Web lists-archives.com

Re: [PATCH 2/8] upload-pack: implement ref-in-want




On Wed, Jun 06 2018, Brandon Williams wrote:

> On 06/05, Ævar Arnfjörð Bjarmason wrote:
>>
>> On Tue, Jun 05 2018, Brandon Williams wrote:
>>
>> > +uploadpack.allowRefInWant::
>> > +	If this option is set, `upload-pack` will support the `ref-in-want`
>> > +	feature of the protocol version 2 `fetch` command.
>> > +
>>
>> I think it makes sense to elaborate a bit on what this is for. Having
>> read this series through, and to make sure I understood this, maybe
>> something like this:
>>
>>    This feature is intended for the benefit of load-balanced servers
>>    which may not have the same view of what SHA-1s their refs point to,
>>    but are guaranteed to never advertise a reference that another server
>>    serving the request doesn't know about.
>>
>> I.e. from what I can tell this gives no benefits for someone using a
>> monolithic git server, except insofar as there would be a slight
>> decrease in network traffic if the average length of refs is less than
>> the length of a SHA-1.
>
> Yeah I agree that the motivation should probably be spelled out more,
> thanks for the suggestion.
>
>>
>> That's fair enough, just something we should prominently say.
>>
>> It does have the "disadvantage", if you can call it that, that it's
>> introducing a race condition between when we read the ref advertisement
>> and are promised XYZ refs, but may actually get ABC, but I can't think
>> of a reason anyone would care about this in practice.
>>
>> The reason I'm saying "another server [...] doesn't know about" above is
>> that 2/8 has this:
>>
>> 	if (read_ref(arg, &oid))
>> 		die("unknown ref %s", arg);
>>
>> Doesn't that mean that if server A in your pool advertises master, next
>> & pu, and you then go and fetch from server B advertising master & next,
>> but not "pu" that the clone will die?
>>
>> Presumably at Google you either have something to ensure a consistent
>> view, e.g. only advertise refs by name older than N seconds, or globally
>> update ref name but not their contents, and don't allow deleting refs
>> (or give them the same treatment).
>>
>> But that, and again, I may have misunderstood this whole thing,
>> significantly reduces the utility of this feature for anyone "in the
>> wild" since nothing shipped with "git" gives you that feature.
>>
>> The naïve way to do slave mirroring with stock git is to have a
>> post-receive hook that pushes to your mirrors in a for-loop, or has them
>> fetch from the master in a loop, and then round-robin LB those
>> servers. Due to the "die on nonexisting" semantics in this extension
>> that'll result in failed clones.
>>
>> So I think we should either be really vocal about that caveat, or
>> perhaps think of how we could make that configurable, e.g. what happens
>> if the server says "sorry, don't know about that one", and carries on
>> with the rest it does know about?
>
> Jonathan actually pointed this out to me earlier and I think the best
> way to deal with this is to just ignore the refs that the server doesn't
> know about instead of dying here. I mean its no worse than what we
> already have and we shouldn't hit this case too often.  And that way the
> fetch can still proceed.
>
>>
>> Is there a way for client & server to gracefully recover from that?
>> E.g. send "master" & "next" now, and when I pull again in a few seconds
>> I get the new "pu"?
>
> I think in this case the client would just need to wait for some amount
> of replication delay and attempt fetching at a later point.
>
>>
>> Also, as a digression isn't that a problem shared with protocol v2 in
>> general? I.e. without this extension isn't it going to make another
>> connection to the naïve LB'd mirroring setup described above and find
>> that SHA-1s as well as refs don't match?
>
> This is actually an issue with fetch using either v2 or v0.  Unless I'm
> misunderstanding what you're asking here.

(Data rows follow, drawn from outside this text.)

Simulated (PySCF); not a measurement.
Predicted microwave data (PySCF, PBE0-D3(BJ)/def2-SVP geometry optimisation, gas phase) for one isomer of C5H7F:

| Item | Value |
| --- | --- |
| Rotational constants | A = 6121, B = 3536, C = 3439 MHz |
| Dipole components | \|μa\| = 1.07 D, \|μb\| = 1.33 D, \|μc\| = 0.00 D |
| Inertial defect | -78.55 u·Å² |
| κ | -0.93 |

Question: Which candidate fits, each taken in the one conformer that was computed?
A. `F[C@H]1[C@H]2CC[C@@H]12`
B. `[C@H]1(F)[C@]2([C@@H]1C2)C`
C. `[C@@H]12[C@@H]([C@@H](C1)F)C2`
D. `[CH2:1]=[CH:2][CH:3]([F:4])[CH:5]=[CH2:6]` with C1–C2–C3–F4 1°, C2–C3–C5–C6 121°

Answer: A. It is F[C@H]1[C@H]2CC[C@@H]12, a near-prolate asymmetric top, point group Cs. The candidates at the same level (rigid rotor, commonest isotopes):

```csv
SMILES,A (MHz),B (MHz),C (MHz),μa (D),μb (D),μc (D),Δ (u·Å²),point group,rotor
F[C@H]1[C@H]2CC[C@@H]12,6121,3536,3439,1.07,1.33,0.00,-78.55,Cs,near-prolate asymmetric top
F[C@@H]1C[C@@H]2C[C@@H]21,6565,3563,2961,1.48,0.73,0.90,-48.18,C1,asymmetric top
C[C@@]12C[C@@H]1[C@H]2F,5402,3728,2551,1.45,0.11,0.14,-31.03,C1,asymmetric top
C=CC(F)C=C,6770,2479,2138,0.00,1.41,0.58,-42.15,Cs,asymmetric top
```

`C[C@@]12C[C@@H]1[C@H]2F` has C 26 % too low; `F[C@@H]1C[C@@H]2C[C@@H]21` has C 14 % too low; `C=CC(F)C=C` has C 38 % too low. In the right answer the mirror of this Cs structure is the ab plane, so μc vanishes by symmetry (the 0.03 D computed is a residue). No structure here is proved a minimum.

Isn't the whole dialog in v1 guaranteed to be with one server from
intial ref advertisement to the client saying have/want, or is that just
with ssh?

In any case the reason the above is an issue here is because you're
getting the advertisement from a different server than you're
negotiating the pack with, right?

>>
>> BREAK.
>>
>> Also is if this E-Mail wasn't long enough, on a completely different
>> topic, in an earlier discussion in
>> https://public-inbox.org/git/87inaje1uv.fsf@xxxxxxxxxxxxxxxxxxx/ I noted
>> that it would be neat-o to have optional wildmatch/pcre etc. matching
>> for the use case you're not caring about here (and I don't expect you
>> to, you're solving a different problem).
>>
>> But let's say I want to add that after this, and being unfamiliar with
>> the protocol v2 conventions. Would that be a whole new
>> ref-in-want-wildmatch-prefix capability with a new
>> want-ref-wildmatch-prefix verb, or is there some less verbose way we can
>> anticipate that use-case and internally version / advertise
>> sub-capabilities?
>>
>> I don't know if that makes any sense, and would be fine with just a
>> ref-in-want-wildmatch-prefix if that's the way to do it. I just think
>> it's inevitable that we'll have such a thing eventually, so it's worth
>> thinking about how such a future extension fits in.
>
> Yes back when introducing the server-side ref filtering in ls-refs we
> originally talked about included wildmatch or other forms of pattern
> matching.  We opted to not over complicate things and favored prefix
> matching because it didn't bake in some subset of globbing or regex and
> it was easier to compute on the server side.
>
> Anyway back to your question.  Yes if at some point in the future we
> wanted to add in wildmatch/pcre to the protocol for ls-refs or for
> ref-in-want then it could be added as a feature or capability.  I don't
> think it would require adding a whole new verb (it probably would for
> the ls-refs case since the verb used there is "ref-prefix") but the
> capability could mean that the "want-ref" verb now understands wildmatch
> patterns in addition to fully qualified refs.

Probably still makes sense to have it be a different verb since some
things in wildmatch / regex are metachars but may be valid in ref names.

Thanks!